115-degree day overheats Twitter data facility in Sacramento

Triple-digit heat takes down Twitter data center

SACRAMENTO - Twitter has several data centers across the country, including here in Sacramento, but according to a CNN report, last week's heat wave overheated the facility. 

We reached out to Twitter which tells us service was not interrupted in the area but what does this mean for the future of the company in Northern California?

 "When you hear Twitter meltdown you think of celebs and politicians, not their actual data centers," says Jeff Denworth, who is the co-founder of Vastdata, a company focused on data storage infrastructure.

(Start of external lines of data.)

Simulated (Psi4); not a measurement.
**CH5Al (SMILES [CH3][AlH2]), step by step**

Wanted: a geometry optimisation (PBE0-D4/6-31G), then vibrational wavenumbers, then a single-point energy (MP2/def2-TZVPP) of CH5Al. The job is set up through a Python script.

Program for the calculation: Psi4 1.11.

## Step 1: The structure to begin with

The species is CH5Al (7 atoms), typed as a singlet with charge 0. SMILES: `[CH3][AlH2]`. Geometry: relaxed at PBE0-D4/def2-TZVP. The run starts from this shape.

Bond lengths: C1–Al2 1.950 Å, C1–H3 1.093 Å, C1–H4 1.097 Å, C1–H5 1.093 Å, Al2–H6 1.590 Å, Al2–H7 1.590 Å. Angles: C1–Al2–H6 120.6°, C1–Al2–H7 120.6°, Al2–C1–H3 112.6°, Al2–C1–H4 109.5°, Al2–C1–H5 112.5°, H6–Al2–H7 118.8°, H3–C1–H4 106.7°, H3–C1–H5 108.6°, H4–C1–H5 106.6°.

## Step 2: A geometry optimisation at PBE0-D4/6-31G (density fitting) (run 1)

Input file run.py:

According to a CNN report, Twitter's Sacrameno-based data center overheated during last week's heat wave.

"For your data center to overheat is a pretty special event," says Denworth,   

 "An average data center is composed of servers used to process application information," he says.   

But on September 5, the local temperature reached 115, and Twitter's Sacramento systems failed.

 "The internal temp of the center got to a point where the organization felt it could no longer keep servers online," says Denworth.    

Twitter tells CBS13 that users in Northern California were not affected.

"When Sacramento gets shut down for overheating those customers get rerouted to Portland and Atlanta," says Denworth, but with temperatures on the rise, Denworth says the threat of the surrounding centers also shutting down could be imminent.

 "What you never hope for Is cascading failure across multiple data centers. The whole service goes down," he says.

So what are the solutions? Denworth says moving the center to a cooler climate is an option but unlikely as the platform's proximity to users is important but pulling some equipment out could help with energy use.

"They make look at the non-corp workload and move them to place with cooler geography. It would probably alleviate the power grid a bit…them moving out could bring a fair bit of benefit to the Sac community," says Denworth.